There are far too many thoughts, to really ever sum up our safari in one post. I am sure we will make a couple posts over time about specific parts of the trip, or reviewing G adventures whom we did the trip with. In the end though, there is an overwhelming amount of feelings and thoughts that you have over a 24-day overland Africa trip. I won’t begin to try to cover it here, but I did want to write out a few thoughts before they fade from memory. (From Erin — the long and short of it is that it is awesome and you can totally hang. [Even we totally hung, and if you ask around, you will find that I am not low maintenance.] If you are thinking of doing a 24-day overland African safari…just do it…it will be amazing. Sure, sometimes you will be uncomfortable, but mostly, it will be just fine. We had a good time on our G Adventures tour — one awesome guide and one fine guide. We are guessing that other operators do it just fine too. Find an operator with a sale going on, and just book it.)
1. A safari is like a really long unedited version of Discovery channel.
Seriously, all the things you see on animal planet are real, and common — not even that hard to find. You can find a sleeping lion next to it’s kill with baboons taunting it for fun, while a jackal tries to creep in and steal some loose meat from the kill.
2. You will appreciate zoos a bit more
I am not talking about sad zoos that mistreat animals. I am talking about ones with breeding programs for endangered animals. Ones that are helping study animal behavior in responsible ways. Even things like Disney’s animal kingdom, which is massive, and really simulates open wild game parks. There are tons of animals in the wild having their habitats split up and destroyed in ways that will decimate the animal populations. Without study and intervention, some species will die because we don’t understand their migration patterns and we destroyed a part of it.
Some of the breeding programs are the best bets to help some animals survive. Also, when an environment is built really well it can help study animal behavior in less invasive and destructive ways than completely invading the space of the few remaining wild groups of animals.
Finally, having seen some animals in a zoo and as a child, I thought the animals just laid around boring like that because they are in captivity — so not true. Free and wild lions will sleep 20 hours a day, and really don’t give a crap about tourists or most other animals if they aren’t hungry at the moment. So, what you see in a good zoo is a pretty accurate sample of their lifestyle. If you are at a humane zoo, you can see real animals behavior without hours in a hot truck. I am not saying that zoos are the same as safaris, or that we don’t need protected parks if we have zoos, I am just saying that good zoos can be part of the overall solution to protect and fund habitats for the planet’s animal population.
3. Everything is 50/50 in Africa.
- Is it going to rain? 50/50
- Will we reach camp before sunset? 50/50
- Does the campsite have hot water? 50/50
- Will we be chased by hyenas when we try to make it to the bathroom in the middle of the night? 50/50
4. After the Safari I have come to appreciate some things much more than I used to, a few examples below:
- hooks (particularly in bathroom showers)
- hot showers
- showers that don’t electrocute you (we ran into slightly electrocuting water faucets at two different campsites)

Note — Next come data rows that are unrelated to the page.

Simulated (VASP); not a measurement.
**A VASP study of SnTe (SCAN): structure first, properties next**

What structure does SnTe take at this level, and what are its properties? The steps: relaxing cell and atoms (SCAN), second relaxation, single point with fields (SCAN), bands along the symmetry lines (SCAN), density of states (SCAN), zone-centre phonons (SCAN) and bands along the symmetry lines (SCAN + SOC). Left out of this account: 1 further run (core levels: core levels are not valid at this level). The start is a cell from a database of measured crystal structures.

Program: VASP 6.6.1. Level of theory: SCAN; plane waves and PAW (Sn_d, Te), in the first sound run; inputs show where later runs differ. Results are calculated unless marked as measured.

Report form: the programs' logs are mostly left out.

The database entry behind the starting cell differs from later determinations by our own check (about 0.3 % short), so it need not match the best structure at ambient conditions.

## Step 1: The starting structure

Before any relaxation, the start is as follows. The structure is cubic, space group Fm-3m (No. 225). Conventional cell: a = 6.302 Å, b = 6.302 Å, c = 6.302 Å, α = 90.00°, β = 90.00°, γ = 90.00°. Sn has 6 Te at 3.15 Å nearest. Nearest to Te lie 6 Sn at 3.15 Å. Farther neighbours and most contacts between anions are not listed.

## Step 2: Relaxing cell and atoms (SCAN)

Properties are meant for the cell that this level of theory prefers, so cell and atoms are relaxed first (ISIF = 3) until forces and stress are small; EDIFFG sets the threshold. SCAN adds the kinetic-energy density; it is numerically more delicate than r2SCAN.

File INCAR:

- flush-able toilets (although I will still take the “long drop” over a flush-able squat toilet)
- traffic laws
- a back-lit kindle
- good headlamps or lanterns
- a real bed
- non-instant coffee (thanks Joel, for the coffee pot filter trick)
- really cold beer (this one is for Mauricio)
5. You will watch something amazingly beautiful and brutal at the same time
Probably the most interesting thing we watched on safari was a leopard that carried it’s Red Buck kill across the road and then up into a tree. It was pretty incredible to watch and it seemed a bit odd to so casually watch the rawness of life.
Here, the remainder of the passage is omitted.